Sony Pictures Classics co-presidents (L-R) Michael Barker and Tom Bernard gather their prizes in Deer Valley Sunday night (Photo: STV)

By S.T. VanAirsdale

The Reeler visited The Hollywood Reporter's tribute to Tom Bernard and Michael Barker Sunday night, where the Sony Pictures Classics bosses were bestowed some pointy glass hardware and feted as "indie moguls" for their contributions to the film industry over the last 25+ years. And while any party with a pair of massage rooms is a party too decadent for me, I had a chance to corner each of the honorees to get their impressions.

"I found it kind of strange, because we're the farthest thing from being moguls that you can imagine," Barker told me. "Our philosophy is that there's no job too menial for anybody to do, even the co-presidents of the company." He also noted the parallels between his partner's and his journey from UA Classics to Orion Classics to Sony Classics and the evolution of Sundance, where the pair has brought its discerning eyes (and checkbooks) for decades. "I do think Sundance's contribution to the evolution of documentary film deserves real mention," he said. "I do think that all of us in the film business are reaping the benefits of Sundance, bringing to our attention the value of the nonfiction film in the marketplace -- and that value is big -- both in revenues and in quality." (Speaking of docs, Barker played it cool following my inquiries about My Kid Could Paint That; "We've expressed an interest," he told me about 12 hours before he dropped $1.85 million on it.)

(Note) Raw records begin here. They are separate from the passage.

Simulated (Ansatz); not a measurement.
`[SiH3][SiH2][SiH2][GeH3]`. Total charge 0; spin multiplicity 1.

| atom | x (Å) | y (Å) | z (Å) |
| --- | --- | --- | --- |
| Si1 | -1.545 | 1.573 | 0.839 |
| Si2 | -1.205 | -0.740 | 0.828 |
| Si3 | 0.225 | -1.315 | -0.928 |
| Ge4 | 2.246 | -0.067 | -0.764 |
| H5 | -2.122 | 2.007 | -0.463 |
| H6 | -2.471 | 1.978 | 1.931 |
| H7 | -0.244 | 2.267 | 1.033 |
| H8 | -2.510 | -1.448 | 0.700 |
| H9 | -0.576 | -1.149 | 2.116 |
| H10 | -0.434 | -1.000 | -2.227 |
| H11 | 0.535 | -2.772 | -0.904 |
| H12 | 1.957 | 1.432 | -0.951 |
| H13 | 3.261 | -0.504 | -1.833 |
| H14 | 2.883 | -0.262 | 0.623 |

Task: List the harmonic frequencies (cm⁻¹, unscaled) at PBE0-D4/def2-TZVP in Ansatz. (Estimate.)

Bernard was in a reflective mood -- at least for a few seconds. "We've been coming here since it was the US Film Festival back in the early '80s," he said, "when a bunch of people came to ski and meet and talk about movies, because back then, when you were in the union, you couldn't work on independent movies. And now it's become so much hype." He then invoked Robert Redford's mantra from the opening day press conference that Sundance "is a festival, not a market: "I would love to see Bob put the market in the festival, so that the market is dealt with as a market, and the festival can be dealt with as a place to see new and fresh movies," Bernard said. "The documentary stuff has always been phenomenal for me, and it distresses me to see when you think of the festival last year, you only remember which movie sold for the most money."

Bernard also noted that even as the festival and the Sundance Institute are virtually unsurpassed in their capacity to provide exposure to new independent filmmakers, those market factors in 2007 may require the Institute to adapt its own mission as well. "I was here in 1981 when they started the Sundance Institute, and it was to help filmmakers make movies," he told me. "Back then, it was really hard to make a movie, and I think they accomplished those goals. But I think they really need to look to the future to teach filmmakers now how to deal with the business of movies after they've made them. Whereas in the '80s, it was all about the business of movies -- and then getting them made. Now it's all about making them, and the business they hand over to strangers. So a lot of movies are not handled in the sale in a way that best serves the film."

Posted at January 23, 2007 11:20 AM

Comments (1)

No job is too menial . . . I remember in NYC in the early 70's when Tom and his girlfriend at the time would go out at night with a bucket of paste and put up posters for indie films all night.